Learning networks have always existed with groups of people organizing around their interests and passions within community centers and  clubs focusing on books, games, sports, etc.  How the Internet and Web 2.0 have changed learning communities is through the ability to announce face-to-face meetings and through online forums-networks. As such, one of the greatest gifts we could offer to our learners is how to find, join, and interact with their own personal learning communities – online and face-to-face.

As kids have more connectivity and access to resources than ever, one challenge is to develop new practices and tools to support them in how they choose to manage learning opportunities.

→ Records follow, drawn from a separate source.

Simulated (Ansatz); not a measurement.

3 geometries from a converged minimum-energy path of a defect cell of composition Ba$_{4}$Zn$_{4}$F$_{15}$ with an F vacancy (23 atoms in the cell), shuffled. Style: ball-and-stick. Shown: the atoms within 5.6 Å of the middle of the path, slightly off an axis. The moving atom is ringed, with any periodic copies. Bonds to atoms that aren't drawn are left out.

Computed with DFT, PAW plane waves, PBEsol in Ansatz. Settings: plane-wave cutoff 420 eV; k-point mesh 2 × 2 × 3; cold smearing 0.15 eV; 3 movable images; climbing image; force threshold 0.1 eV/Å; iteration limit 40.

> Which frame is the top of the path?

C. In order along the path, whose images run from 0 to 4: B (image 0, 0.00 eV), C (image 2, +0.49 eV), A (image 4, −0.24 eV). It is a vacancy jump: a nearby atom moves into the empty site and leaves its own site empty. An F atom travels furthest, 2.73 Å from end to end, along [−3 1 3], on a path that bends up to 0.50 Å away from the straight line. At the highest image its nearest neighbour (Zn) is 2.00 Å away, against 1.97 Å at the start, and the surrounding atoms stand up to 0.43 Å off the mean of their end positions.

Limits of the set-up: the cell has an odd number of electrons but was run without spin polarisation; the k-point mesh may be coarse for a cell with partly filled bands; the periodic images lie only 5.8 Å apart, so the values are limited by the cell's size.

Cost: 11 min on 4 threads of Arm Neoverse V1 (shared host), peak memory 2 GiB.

The challenge presented to us (as educators) is to empower them to consistently share those interests and activities that happen elsewhere and that paint a fuller portrait of who they are as learners. http://dmlcentral.net/blog/akili-lee/check-learning-and-social-learning-networks

Some resources for assisting students in learning about and developing their own learning communities:

http://www.phoenix.edu/uopx-knowledge-network/articles/current-conversations/connection-collaboration-creation.html

Written by Jackie Gerstein, Ed.D.

August 29, 2011 at 2:54 am

Reading: A Natural Human Phenomenon Given the Right Conditions

leave a comment »

The written word is a fairly new development in human evolution given the history of humankind.  Even so, it has become a common and natural way of communication for a lot of people in our current times.  School curriculum often presents reading and writing as a forced, unnatural skill to be acquired through hard work.

As an elementary student, I was required to do the requisite book reports.  I wasn’t interested in the books I was told to read.  I learned how to creatively tweak the book cover summaries to write these reports – receiving A’s and B’s for books never read.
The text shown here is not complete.